How is atomic_flag
is implemented? It feels to me that on x86-64 it is equivalent to atomic_bool
anyway, but it is just a guess. Might the x86-64 implementation be any different from arm or x86?
Yeah, on normal CPUs where atomic<bool>
and atomic<int>
are also lock-free, it's pretty much like atomic<bool>
, using the same instructions. (x86 and x86-64 have the same set of atomic operations available.)
You might think that it would always use x86 lock bts
or lock btr
to set / reset (clear) a single bit, but it can be more efficient to do other things (especially for a function that returns a bool instead of branching on it). The object is a whole byte so you can just store or exchange the whole byte. (And if the ABI guarantees that the value is always 0
or 1
, you don't have to booleanize it before returning the result as a bool
)
GCC and clang compile test_and_set
to a byte exchange, and clear to a byte store of 0
. We get (nearly) identical asm for atomic_flag
test_and_set
as f.exchange(true);
#include <atomic>
bool TAS(std::atomic_flag &f) {
return f.test_and_set();
}
bool TAS_bool(std::atomic<bool> &f) {
return f.exchange(true);
}
void clear(std::atomic_flag &f) {
//f = 0; // deleted
f.clear();
}
void clear_relaxed(std::atomic_flag &f) {
f.clear(std::memory_order_relaxed);
}
void bool_clear(std::atomic<bool> &f) {
f = false; // deleted
}
On Godbolt for x86-64 with gcc and clang, and for ARMv7 and AArch64.
## GCC9.2 -O3 for x86-64
TAS(std::atomic_flag&):
mov eax, 1
xchg al, BYTE PTR [rdi]
ret
TAS_bool(std::atomic<bool>&):
mov eax, 1
xchg al, BYTE PTR [rdi]
test al, al
setne al # missed optimization, doesn't need to booleanize to 0/1
ret
clear(std::atomic_flag&):
mov BYTE PTR [rdi], 0
mfence # memory fence to drain store buffer before future loads
ret
clear_relaxed(std::atomic_flag&):
mov BYTE PTR [rdi], 0 # x86 stores are already mo_release, no barrier
ret
bool_clear(std::atomic<bool>&):
mov BYTE PTR [rdi], 0
mfence
ret
Note that xchg
is also an efficient way to do a seq_cst
store on x86-64, usually more efficient than the mov
+ mfence
that gcc uses. Clang uses xchg
for all of these (except the relaxed store).
Amusingly, clang re-booleanizes to 0/1 after the xchg in atomic_flag.test_and_set()

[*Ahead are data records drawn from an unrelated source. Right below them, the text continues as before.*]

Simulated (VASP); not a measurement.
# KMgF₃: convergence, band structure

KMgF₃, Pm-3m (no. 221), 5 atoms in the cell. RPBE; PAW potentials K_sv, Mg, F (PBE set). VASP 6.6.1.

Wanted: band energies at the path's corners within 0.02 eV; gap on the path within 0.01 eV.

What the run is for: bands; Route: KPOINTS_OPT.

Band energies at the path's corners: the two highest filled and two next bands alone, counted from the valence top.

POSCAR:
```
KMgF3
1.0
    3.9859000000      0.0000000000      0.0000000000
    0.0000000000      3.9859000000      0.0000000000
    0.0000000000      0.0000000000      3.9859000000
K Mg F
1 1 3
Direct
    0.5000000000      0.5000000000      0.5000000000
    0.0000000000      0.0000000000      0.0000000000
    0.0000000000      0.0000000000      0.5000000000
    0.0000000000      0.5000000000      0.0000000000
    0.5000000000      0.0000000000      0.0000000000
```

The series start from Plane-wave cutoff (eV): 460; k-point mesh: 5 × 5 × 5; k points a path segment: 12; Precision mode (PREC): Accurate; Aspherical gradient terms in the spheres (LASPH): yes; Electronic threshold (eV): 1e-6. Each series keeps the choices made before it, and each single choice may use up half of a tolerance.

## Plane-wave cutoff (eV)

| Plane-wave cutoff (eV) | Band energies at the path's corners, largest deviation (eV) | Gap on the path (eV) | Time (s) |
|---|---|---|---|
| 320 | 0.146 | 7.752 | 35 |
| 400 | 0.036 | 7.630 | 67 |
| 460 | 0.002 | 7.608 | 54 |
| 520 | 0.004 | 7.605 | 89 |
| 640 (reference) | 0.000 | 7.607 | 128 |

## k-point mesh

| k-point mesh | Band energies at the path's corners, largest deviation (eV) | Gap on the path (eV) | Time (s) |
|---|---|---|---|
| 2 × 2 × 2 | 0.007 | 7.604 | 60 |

, but GCC instead does it after atomic<bool>
. clang does a weird and al,1
in TAS_bool, which would treat values like 2
as false. It seems totally pointless; the ABI guarantees that a bool
in memory is always stored as a 0
or 1
byte.
For ARM, we have ldrexb
/ strexb
exchange retry loops, or just strb
+ dmb ish
for the pure store. Or AArch64 can use stlrb wzr, [x0]
for clear
or assign-false to do a sequential-release store (of the zero-register) without needing a barrier.